2007 was a good year for breaking rail speed records, says Alastair McKenzie

The flurry of investment in rail infrastructure all over the world has led some to hail 2007 as the Year of the Railway Reborn. Environmental concerns aside—rail travel is infinitely more green than air travel—there seemed to be a real shift in thinking. The year got off to a flying start in January with high-speed train debuts in Taiwan (Taipei-Kaohsiung) and Ireland (Cork-Dublin), and then gathered even more momentum with February's speed record of 553km per hour (343.6mph) on the new TGV line between Paris and Strasbourg, which opened in June.

The action switched to the UK in October with the government giving the go-ahead to London's massive Crossrail project (to read more details about the east-west rail link, buried deep under central London click here); the breaking of more speed records on the Channel Tunnel Rail Link (now called High Speed 1); Eurostar's relocation from Waterloo to St Pancras and the near-simultaneous opening of the new international station at Ebbsfleet—plus the opening of Thameslink platforms at St Pancras.
So what is to come? Well, in the short term, we're not finished in London. St Pancras Chambers, the stunning, Grade I listed Victorian building at the front of the station (which used to include the Midland Grand Hotel whose last paying guest departed in 1935), has yet to be restored to its former glory as a glamorous station hotel.

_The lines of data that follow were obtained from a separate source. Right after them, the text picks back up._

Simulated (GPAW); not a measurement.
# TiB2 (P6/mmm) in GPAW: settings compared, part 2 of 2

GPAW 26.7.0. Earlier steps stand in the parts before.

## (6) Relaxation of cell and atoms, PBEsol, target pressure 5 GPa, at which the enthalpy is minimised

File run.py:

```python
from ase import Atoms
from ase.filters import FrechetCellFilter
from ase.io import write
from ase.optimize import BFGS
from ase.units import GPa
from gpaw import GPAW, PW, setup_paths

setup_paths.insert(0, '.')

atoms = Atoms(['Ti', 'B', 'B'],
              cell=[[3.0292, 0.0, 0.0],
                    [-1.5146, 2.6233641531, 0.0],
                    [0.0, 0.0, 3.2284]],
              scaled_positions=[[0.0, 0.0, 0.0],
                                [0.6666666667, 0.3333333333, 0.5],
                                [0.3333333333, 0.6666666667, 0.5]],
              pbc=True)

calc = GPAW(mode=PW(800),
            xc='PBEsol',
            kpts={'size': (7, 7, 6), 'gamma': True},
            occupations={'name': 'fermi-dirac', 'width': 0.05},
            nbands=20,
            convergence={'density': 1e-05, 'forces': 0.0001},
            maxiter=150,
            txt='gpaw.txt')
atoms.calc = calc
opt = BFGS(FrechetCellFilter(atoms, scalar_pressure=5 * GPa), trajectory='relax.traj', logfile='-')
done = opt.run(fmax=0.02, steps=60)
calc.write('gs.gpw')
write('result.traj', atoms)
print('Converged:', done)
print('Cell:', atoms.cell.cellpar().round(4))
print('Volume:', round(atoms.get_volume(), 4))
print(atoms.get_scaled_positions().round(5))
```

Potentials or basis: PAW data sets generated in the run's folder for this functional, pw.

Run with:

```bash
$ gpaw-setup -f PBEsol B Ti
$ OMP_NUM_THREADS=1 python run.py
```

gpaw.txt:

In January 2010, Eurostar trains at St Pancras are likely to be joined by trains in other liveries as the EU throws the European high-speed rail network open to competition. Not only have rail companies such as Deutsche Bahn and Virgin expressed an interest in operating international rail services, but as Conservative MP Julian Brazier recently noted, even some of Eurostar's airborne competitors, such as Air France, are reported to be interested.

Brazier was speaking in a House of Commons transport debate held in the wake of the St Pancras opening in which MPs congratulated themselves on the successful launch of High Speed 1 (HS1) and began enthusiastically laying the early parliamentary groundwork for HS2 (St Pancras to Manchester), HS3 (East Coast), and a range of future routes, all the way up to a jocularly proposed HS15 (to Norwich). Rail is back.